Hello, i need a help with modeling some simple stuff:
A have small and simple generative model, which create users with some dialogs (0-3), each dialog took some time from exponential dist.
A can’t figure out how create this dynamic shape (0-3), so for example i have 1000 users and each can create 0-3 dialogs… so i have dynamic dataset size.
import numpy as np
import numpy.random as rnd
import pandas as pd
rnd.seed(42)
users_count = 1_000
users_rct_prob = np.array([.1, .9]) # control and test group
dialog_prob = np.array([.4, .4, .15, .05]) # prob to write 0-3 dialogs, zero = not wrote
dialog_auto = np.array([.33, .33, .34]) # probs factor [automatize dialog, reduce duration, do nothing]
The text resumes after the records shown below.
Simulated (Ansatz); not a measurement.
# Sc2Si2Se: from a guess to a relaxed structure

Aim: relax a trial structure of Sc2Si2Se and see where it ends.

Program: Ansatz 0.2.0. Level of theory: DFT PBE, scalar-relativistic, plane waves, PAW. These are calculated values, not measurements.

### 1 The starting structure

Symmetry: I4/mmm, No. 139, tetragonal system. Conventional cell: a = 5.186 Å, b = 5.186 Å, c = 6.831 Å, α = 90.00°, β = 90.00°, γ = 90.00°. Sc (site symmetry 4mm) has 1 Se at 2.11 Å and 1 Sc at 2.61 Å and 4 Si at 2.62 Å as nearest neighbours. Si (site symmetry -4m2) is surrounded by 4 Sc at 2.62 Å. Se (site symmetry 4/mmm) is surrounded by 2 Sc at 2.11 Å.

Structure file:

dialog_auto_mult = np.array([0, .33, 1]) # factor for dialog duration
dialog_duration_mean = 4 # param for duration
def generate_data():
dialogs_users_rct = rnd.choice(np.arange(len(users_rct_prob)), p=users_rct_prob, size=users_count)
dialogs_users_count = rnd.choice(np.arange(len(dialog_prob)), p=dialog_prob, size=users_count)
dialogs_rct = np.repeat(dialogs_users_rct, dialogs_users_count)
dialogs_count = np.repeat(dialogs_users_count, dialogs_users_count)
dialogs_user_id = np.repeat(np.arange(users_count), dialogs_users_count)
dialogs_auto = rnd.choice(dialog_auto_mult, p=dialog_auto, size=sum(dialogs_users_count))
dialog_duration = rnd.exponential(scale=dialog_duration_mean, size=sum(dialogs_users_count))
dialog_duration_observed = dialog_duration - dialog_duration * dialogs_auto * dialogs_rct
df = pd.DataFrame({
'user': dialogs_user_id,
'duration_true': dialog_duration,
'duration_obs': dialog_duration_observed,
'auto': dialogs_auto,
'group': dialogs_rct,
'count': dialogs_count,
})
return df
Here i used choice, but in real example it could be poisson rv.
I finking about create expotential rv with shape (1000, 4) and choose from it only that i need, but i don’t know how to do it.
So can you help me to create pymc model for this generative model?